Land owners

Stakeholder role in grid projects: 

Land owners are stakeholders of power grid projects whose physical property is crossed by the overhead power line or underground cable. Unlike Adjacent communities which are indirectly affected by the project e.g. by its visual impact on the surrounding countryside, Land owners directly deal with pylons constructed on their premises or cable corridors passing over their property. By varying means of national legislation or lack thereof, Land owners are typically compensated financially for the use of their land – in one way or another, depending on their cooperation and agreement to the use of land by TSOs to construct the grid connection. In case of failure to reach an agreement, land usage issues are normally settled in court where expropriation of Land owners may be the final means of dispute settlement.
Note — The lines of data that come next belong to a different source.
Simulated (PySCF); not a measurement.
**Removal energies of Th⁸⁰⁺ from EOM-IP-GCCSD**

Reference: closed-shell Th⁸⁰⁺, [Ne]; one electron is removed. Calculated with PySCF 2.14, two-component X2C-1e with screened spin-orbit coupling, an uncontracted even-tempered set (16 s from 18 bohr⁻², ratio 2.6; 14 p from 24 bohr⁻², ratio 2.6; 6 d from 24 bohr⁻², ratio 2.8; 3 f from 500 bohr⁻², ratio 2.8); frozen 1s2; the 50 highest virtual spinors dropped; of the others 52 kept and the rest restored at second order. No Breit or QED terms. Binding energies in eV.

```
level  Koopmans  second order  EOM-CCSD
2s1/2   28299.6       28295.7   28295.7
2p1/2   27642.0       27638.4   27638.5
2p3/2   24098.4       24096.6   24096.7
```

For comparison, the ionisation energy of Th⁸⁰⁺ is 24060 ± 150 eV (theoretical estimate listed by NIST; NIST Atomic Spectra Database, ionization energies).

Given the means of compensation for Land owners available by law and in practice, Land owners usually become constructively engaged with other stakeholders of the project. Moreover, Land owners can play a crucial role in defining the precise routing of a grid section. This is especially true for the positioning of pylons for overhead power lines because they possess the best knowledge of local premises and because they can determine where a pylon may be least detrimental to ongoing economic activities, such as farming. For TSOs, it is hence more than worthwhile to engage Land owners and consider their input and opinion on the construction of the power line.

 

 

Primary concern with grid projects: 
Usual patterns: 

Land owners’ primary concern with grid projects are the effects that the physical infrastructure (underground cables, pylons for overhead lines etc.) will have on their property and its economic usability. 

Further project-specific questions: 
  • What kinds of pylons are used by the project at which section?    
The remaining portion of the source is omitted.